It was said of the one team that it had no heart and of the other that it had no talent. If that is so, then there were imposters on the artificial greenswards in Philadelphia and Houston last week, playing with heart and ability in five of the most amazing baseball games ever strung together. The Phillies, the celebrated gutless choke artists of legend, won, finally, on heart, beating the Astros two games out of three on Houston's ersatz turf and rallying from behind in the final nail-biter after they were all but laid to rest. The Astros, the Joe Blows of baseball, established that they had the talent to stave off until the very end the superior firepower of Philadelphia.
But it was the Phillies, fighting the Astros, the odds and their own image, who came through to win their first National League pennant in 30 years. They did it after Houston had apparently won the final league playoff game Sunday with a three-run seventh inning. But the Phillies came back from the 5-2 deficit, finishing off Nolan Ryan and rocking his successors in a five-run eighth. Then it was the Astros' turn, tying the score in their half of the eighth on run-scoring singles by Rafael Landestoy and Jose Cruz. And so it went, into extra innings for the fourth consecutive game, a postseason record.

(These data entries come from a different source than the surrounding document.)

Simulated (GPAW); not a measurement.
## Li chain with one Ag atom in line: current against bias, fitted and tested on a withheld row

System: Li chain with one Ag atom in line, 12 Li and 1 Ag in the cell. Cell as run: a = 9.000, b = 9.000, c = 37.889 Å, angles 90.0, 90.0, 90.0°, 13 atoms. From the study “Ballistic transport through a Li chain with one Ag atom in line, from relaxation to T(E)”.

In the 10th, Del Unser ripped a double down the rightfield line, the ball skipping crazily over the head of Astro First Baseman Dave Bergman. Unser scored the eighth and winning run when Garry Maddox hit Frank LaCorte's first pitch to him on a line to center, just beyond the reach of a frantic Terry Puhl. The Phillies were in the World Series at last.
It was a proud moment for both teams. "Everybody in the country realizes now that we are a better club than people thought," said Houston Manager Bill Virdon. "This shows we do have emotions," said Phillie Shortstop Larry Bowa. "It's not that we tried to lose in the past. We just got beat. Our fans didn't understand. Maybe now they will."
It had been the most eventful and raggedly exciting series since divisional playoffs began in 1969. The third game went scoreless into the 11th inning, a National League Championship Series record, and the fourth, which took three hours and 55 minutes to finish, was the longest playoff game by the clock. The Phillies left the embarrassing total of 25 runners on base while losing Games 2 and 3, and Phillie pitchers walked 17 batters in Games 3 and 4. In Game 2 four batters—three Phillies and an Astro—struck out with the bases loaded. Seven intentional walks were issued by the two teams in Game 3. Also in Game 3, the Astros' Joe Niekro pitched 10 shutout innings and did not get the win. Two runners, one from each team, were doubled off first base on fly balls to the outfield in the series, and the Astros' Gary Woods was out when he left third base before a potential sacrifice fly was caught.
The most nearly normal game was the first, played in Veterans Stadium before a playoff-record crowd of 65,277, most of whom vented long years of postseason frustration on former favorites Bowa, Bob Boone and Greg Luzinski during the pregame introductions. Bowa and Boone both got hits in the game, and Luzinski merely won it. The Phils were trailing the Astros and Ken Forsch 1-0 in the sixth when Luzinski came to bat with two outs and Pete Rose on first. The Bull worked Forsch to a 3-2 count and then hit a low, inside fastball deep into the leftfield seats for the winning runs as his detractors cheered. The puckish Tug McGraw shut down the Astros the last two innings in relief of Steve Carlton.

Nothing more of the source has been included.